Reputation: 828
I want to calculate a series of approx 1.000.000 wilcox.tests in R:
result <- foreach(i = 1:ncol(data), .combine=bind_rows, .multicombine= TRUE, .maxcombine = 1000 ) %do% {
w = wilcox.test(data[,i]~as.factor(groups),exact = FALSE)
df <- data.frame(Characters=character(),
Doubles=double(),
Doubles=double(),
stringsAsFactors=FALSE)
df[1,] = c(colnames(data)[i], w$statistic, w$p.value)
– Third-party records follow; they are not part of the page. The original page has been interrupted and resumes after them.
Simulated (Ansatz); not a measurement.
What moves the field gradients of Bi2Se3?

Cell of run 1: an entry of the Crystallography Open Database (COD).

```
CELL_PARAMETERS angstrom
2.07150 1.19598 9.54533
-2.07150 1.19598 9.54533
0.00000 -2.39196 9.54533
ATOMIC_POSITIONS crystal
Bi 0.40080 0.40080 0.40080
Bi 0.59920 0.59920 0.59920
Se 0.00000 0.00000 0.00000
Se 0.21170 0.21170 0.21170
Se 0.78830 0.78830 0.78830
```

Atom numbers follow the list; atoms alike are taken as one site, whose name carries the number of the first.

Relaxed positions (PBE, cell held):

rownames(df) = colnames(beta_t1)[i]
colnames(df) = c("cg", "statistic", "p.value")
return(df)
}
If I do it with %dopar% and 15 cores it is slower than with single core %do%. I suspect it is a memory access problem. My processors are hardly used to capacity either. Is it possible to split the data dataframe into chunks and then have each processor calculate 100K and then add them together? How can I speed up this foreach loop?
Upvotes: 0
Views: 601
Reputation: 546213
One thing that’s immediately striking is that you use eight lines to create and return a data.frame where a single expression is sufficient:
data.frame(
cg = colnames(data)[i],
statistic = w$statistic,
p.value = w$p.value
row.names = colnames(beta_t1)[i]
stringsAsFactors = FALSE
)
However, the upshot is that after the loop is run, foreach
has to row-bind all these data.frames, and that operation is slow. It’s more efficient to return a list of the p-values and statistics and forget about the row and column names (these can be provided afterwards, and then don’t require subsetting and re-concatenation).
That is, change your code to
result = foreach(col = data) %do% {
w = wilcox.test(col ~ as.factor(groups), exact = FALSE)
list(w$statistic, w$p.value)
}
# Combine result and transform it into a data.frame:
results = data.frame(
cg = colnames(data),
statistic = vapply(results, `[[`, double(1L), 1L),
p.value = vapply(results, `[[`, double(1L), 2L),
row.names = colnames(beta_t1),
stringsAsFactors = FALSE # only necessary for R < 4.0!
)
(I never use foreach
so I’m not exactly sure how to use it here but the above should roughly work; otherwise try mclapply
from the ‘parallel’ package, it does the same, just using the familiar syntax of lapply
.)
Upvotes: 2